In last week’s post I talked about what you can do when someone you know and love is in grief or going through a loss. While I did said it is better to say something than nothing at all, there are a few things that are not helpful to say to anyone dealing with difficult emotions.
This is by no means an exhaustive list nor will all of these things offend everyone, but as a general rule avoid saying the following:
1. “I know how you feel.” Let’s admit it- no you don’t. Even if you have been through a similar situation the feelings that are alive for them may be very different than what you felt. “How are you feeling?” is a much kinder and open-ended thing to say. This allows the grieving person to express themselves as well but be prepared to hear the real answer and not a sugar-coated version. Grief is raw.
2. “Are you still thinking about that?” or “You really should be over that by now.” No explanation needed here I hope.
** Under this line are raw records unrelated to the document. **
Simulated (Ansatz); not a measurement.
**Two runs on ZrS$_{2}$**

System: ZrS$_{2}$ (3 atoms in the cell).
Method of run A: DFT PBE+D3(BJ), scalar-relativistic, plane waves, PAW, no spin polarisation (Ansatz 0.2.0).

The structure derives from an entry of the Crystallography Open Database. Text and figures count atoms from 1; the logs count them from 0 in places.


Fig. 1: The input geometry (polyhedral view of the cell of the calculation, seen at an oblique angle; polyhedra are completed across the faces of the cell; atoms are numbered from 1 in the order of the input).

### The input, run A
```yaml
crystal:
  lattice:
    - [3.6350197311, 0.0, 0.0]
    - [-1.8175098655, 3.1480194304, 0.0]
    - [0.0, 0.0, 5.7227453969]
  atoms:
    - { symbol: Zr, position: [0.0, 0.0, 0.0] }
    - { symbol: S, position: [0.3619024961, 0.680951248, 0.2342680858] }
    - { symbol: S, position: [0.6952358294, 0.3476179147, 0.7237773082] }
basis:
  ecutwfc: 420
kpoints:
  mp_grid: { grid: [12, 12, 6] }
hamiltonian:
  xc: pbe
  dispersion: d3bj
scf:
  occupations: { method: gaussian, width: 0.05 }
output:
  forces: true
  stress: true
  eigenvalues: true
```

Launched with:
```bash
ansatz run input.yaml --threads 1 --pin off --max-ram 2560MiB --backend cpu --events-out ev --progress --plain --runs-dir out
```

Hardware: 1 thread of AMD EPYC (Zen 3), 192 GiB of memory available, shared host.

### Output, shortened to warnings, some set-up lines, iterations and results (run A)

3. “It’s time to get on with your life.” This implies that somehow the grief is not a part of life.
4. “It could have been worse.” This totally invalidates how a person is feeling.
5. “It was God’s will.” I don’t care if you really believe it to be true of not, it is not helpful in the immediate place of grief. This is a conclusion that needs to be reached by the person grieving and not told from the outside.
6. “You shouldn’t say that.” Grieving people will say and do all sorts or extreme things when they are feeling low. It is important to be able to express openly and honestly all the doubts, anger, fears and sadness that come with the grieving process.
7. “When are you going to be normal again?” First of all, what is normal? If you can honestly answer that question, then you will probably realize that there is no such thing. We are constantly changing and growing. Sometimes normal is lighthearted, angry, sad, fun, depressing. If what you want to know is “when will you be like the person you were before?” the honest answer is probably never. While things will go back to a more moderate place eventually, the bereaved have to find a “new normal.”
8. “You have so much to be thankful for.” Again, denies how a person is feeling in that moment.
9. “You should just __________” (fill in the blank: get married again, have another child, get a new house.) Replacing the person or thing lost will never make the grief go away. Grief needs to be allowed in order for real healing to happen.
10. “If you would have ________ this never would have happened.” Blame is not helpful anywhere.
Timing and context are very important in these situations. If you are questioning whether you want to say a certain thing, take a moment and ask yourself “how would I feel if I were in their shoes and someone told me that?” In the end use Love as your guide.